The ERB was introduced into Parliament on 10th October after an increasing level of media attention just ahead of the manifesto commitment to provide draft legislation within the first 100 days of the Labour government coming to power.

It is a large bill which contains 28 reforms to employment law. However, contrary to some of the more excitable reports, many of these will not come into force immediately. Indeed there remains significant amounts of consultation with employers to be undertaken and details filled in by regulations. The government intends to commence consultation in 2025 with the majority of the reforms starting to come into effect during 2026. Arguably the most eye catching reform, making the ability to claim unfair dismissal a ‘day one’ right rather than following 2 years continuous employment as at present, is scheduled to come into force in the autumn of 2026.

Therefore whilst there is always a need for employers to be aware of changes to the employment law landscape which they will need to adapt to, there is certainly no need to panic at this stage.

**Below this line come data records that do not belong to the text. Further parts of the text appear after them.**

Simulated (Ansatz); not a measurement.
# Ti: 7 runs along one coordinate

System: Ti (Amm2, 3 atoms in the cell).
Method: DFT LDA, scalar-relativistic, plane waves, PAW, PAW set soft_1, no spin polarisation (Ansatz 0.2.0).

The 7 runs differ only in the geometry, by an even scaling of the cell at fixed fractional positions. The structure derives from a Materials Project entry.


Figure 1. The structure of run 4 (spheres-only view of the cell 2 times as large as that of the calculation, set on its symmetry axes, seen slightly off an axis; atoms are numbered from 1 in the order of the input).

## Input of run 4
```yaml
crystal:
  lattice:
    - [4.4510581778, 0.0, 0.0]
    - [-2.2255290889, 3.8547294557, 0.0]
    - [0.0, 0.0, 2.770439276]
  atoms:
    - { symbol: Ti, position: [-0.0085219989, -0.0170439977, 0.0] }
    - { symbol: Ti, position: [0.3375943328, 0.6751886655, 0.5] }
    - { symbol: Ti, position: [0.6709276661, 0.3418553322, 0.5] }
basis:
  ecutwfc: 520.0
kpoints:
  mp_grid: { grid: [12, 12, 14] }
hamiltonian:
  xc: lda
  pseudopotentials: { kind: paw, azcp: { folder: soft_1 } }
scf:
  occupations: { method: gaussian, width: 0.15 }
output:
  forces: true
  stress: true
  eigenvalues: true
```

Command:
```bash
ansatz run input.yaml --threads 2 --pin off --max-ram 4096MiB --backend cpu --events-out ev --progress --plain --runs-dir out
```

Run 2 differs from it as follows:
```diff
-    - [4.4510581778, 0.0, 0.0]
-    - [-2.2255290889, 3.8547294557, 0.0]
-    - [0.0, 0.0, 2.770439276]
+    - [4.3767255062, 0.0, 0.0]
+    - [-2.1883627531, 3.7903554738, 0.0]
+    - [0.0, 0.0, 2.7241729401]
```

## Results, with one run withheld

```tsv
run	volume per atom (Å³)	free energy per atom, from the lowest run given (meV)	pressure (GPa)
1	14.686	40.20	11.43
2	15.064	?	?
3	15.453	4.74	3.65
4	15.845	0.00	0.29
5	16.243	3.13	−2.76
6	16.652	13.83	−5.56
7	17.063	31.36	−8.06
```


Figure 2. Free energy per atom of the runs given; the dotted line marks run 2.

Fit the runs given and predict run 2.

The key changes which are proposed include:

Making unfair dismissal a ‘day one’ right – The government propose that although there will be the right to claim unfair dismissal from the start of the employment relationship, there will be a different standard of reasonableness to assess fairness or otherwise of dismissals occurring during an initial period of employment. This has been referred to as a statutory probationary period during which it would appear that a more light touch to the management of performance or conduct concerns may be undertaken. It is currently suggested that that probationary period will be 9 months long although this will be the subject of consultation in the coming period. Again subject to consultation the proposal is that there will be a requirement to meet with the employee to discuss the concerns regarding performance or conduct and that compensation for successful claims arising during this initial period may be calculated in a different manner. 

Redundancy - there is a proposal to extend enhanced protection in redundancy situations to a period following return to work after maternity leave and also extend it to return from adoption and shared parental leave. 

In collective redundancies (where an employer proposes to make 20 or more employees redundant within a 90 day period) it is proposed to remove the reference to ‘one establishment’. This means that rather than at present where the proposed redundancy in each branch or ‘establishment’ is considered in order to decide whether the collective consultation obligations have been engaged, consideration would be given the whole business. This would inevitably result in collective consultation obligations being triggered more frequently than at present. 

Zero hours contracts – those employed on a zero hours contract will have the right to a contract guaranteeing them a fixed working pattern if they have, in practice, worked that pattern of hours over a specified reference period. 

It is also proposed that employees whose scheduled shifts are cancelled, moved or curtailed at short notice will be entitled to a payment from the employer to compensate for that late notice. The amount of the payment to be made and the period of prior notice which must be given in order to avoid liability for the additional payment will be set in regulations. 

Statutory Sick Pay – the current regime is that the first 3 days of absence are unpaid and those employees earning below the lower earnings limit for National Insurance contributions are not eligible to receive SSP. Both of these restrictions are to be removed and so SSP (currently paid at £116.75 per week) will be paid from the first day of absence. The Bill contains provisions for those low paid employees who previously would not be entitled to SSP at all to be paid less than then statutory rate of SSP, possibly in a similar manner to that which applies when calculating statutory maternity and other payments for low paid employees, by limiting it to a certain percentage of their normal earnings.

Fire and Rehire practices – these will be outlawed by making the dismissal of an employee for refusing to agree to a change in terms and conditions of employment automatically unfair. 

Flexible working arrangements  - the current regime of requesting flexible working arrangements, which have been a ‘day one’ right since April 2024 will be strengthened by making flexibility the default position where it is ‘practical’ to do so. It is proposed to change the current obligation to deal with a flexible working request in a reasonable manner, to one which is to make a reasonable decision. Employers will need to identify which of the current grounds for refusal apply and (this is the new bit) why the employer considers that the decision is reasonable in all of the circumstances. 

Paternity, parental and bereavement leave – will also become a ‘day one’ right. Statutory bereavement leave will be available on the death of a wider category of individuals than at present when it is limited to the death of a child under 18 or stillbirth after 24 weeks of pregnancy.

All in all, there are some chunky reforms being proposed here, but the final form that they will take is far from certain and there will be time for employers to consider and make appropriate preparations before they come into force. We will be on hand to assist with any changes to your current processes which may be required as the Bill comes into law, but in the meantime ‘keep calm and carry on’ may be the best approach.